Of all the lessons I learned running a startup, figuring out how to deal with people who did not take us seriously solely because of our age might have been the most important. Many times, I could tell that the person on the other end of the telephone or across the desk was thinking “who are these kids and why are they talking to me?” It was obvious that being young hurt our credibility before we even said a word. We were confident in our idea and business plan and were usually able to get past any initial credibility issues, but it was a definite obstacle. In general, other entrepreneurs, VCs and angels were more likely to take us seriously from the start, compared to professionals or employees of other companies. After a few shaky meetings and calls, we asked for advice from our lawyer and other successful entrepreneurs who had been through the same process.
We realized that many people who were older than us had an image of young people in their heads that was hard to break. Many older people thought that young people were lazy, lacked direction and would not follow through on a project. From the beginning, we always were professional, well dressed, on time and prepared, but we realized we had to overcompensate if we wanted to get through to people more quickly. Here’s what worked for us:
- Do Your Research – We spent hours researching any possible question someone might have so that we would never be surprised.
- Cut the Humor – In most cases, older people equate younger people with fooling around and not being serious. Many times, jokes hurt your credibility
- Schedule Morning Meetings – Many people were surprised when we would ask for meetings from 7-9am, as it shattered the mold of young people sleeping in.
- Be Persistent – If you want a meeting, keep calling and leave professional messages. You will be rewarded for your efforts.
- Articulate Your Goals – We sent short lists of what we wanted to cover during meetings or calls the day before, as it put the person in a serious frame of mind.

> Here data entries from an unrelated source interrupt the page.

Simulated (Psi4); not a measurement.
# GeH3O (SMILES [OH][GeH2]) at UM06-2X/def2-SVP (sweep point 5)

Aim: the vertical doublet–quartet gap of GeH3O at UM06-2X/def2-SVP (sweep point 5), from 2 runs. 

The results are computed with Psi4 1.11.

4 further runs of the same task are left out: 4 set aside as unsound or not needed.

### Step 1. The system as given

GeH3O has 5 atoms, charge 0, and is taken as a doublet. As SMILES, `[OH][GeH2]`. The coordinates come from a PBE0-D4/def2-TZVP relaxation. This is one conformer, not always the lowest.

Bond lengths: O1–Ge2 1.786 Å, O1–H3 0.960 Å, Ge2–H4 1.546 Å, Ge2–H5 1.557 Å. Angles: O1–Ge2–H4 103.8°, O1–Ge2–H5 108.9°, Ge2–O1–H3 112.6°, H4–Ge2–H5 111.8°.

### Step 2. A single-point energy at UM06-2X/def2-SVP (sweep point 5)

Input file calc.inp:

- Talk Less, Listen More – Young people are stereotyped as know-it-alls. Talk less and listen more and people will take you more seriously.
While most of these are common sense and can be used with any audience whether they are younger or older, its important to remember your audience. We used these strategies and success followed. Have you ever not been taken seriously because of your age? Do you agree that its necessary to overcompensate for youth for specific audiences? What other strategies have you used?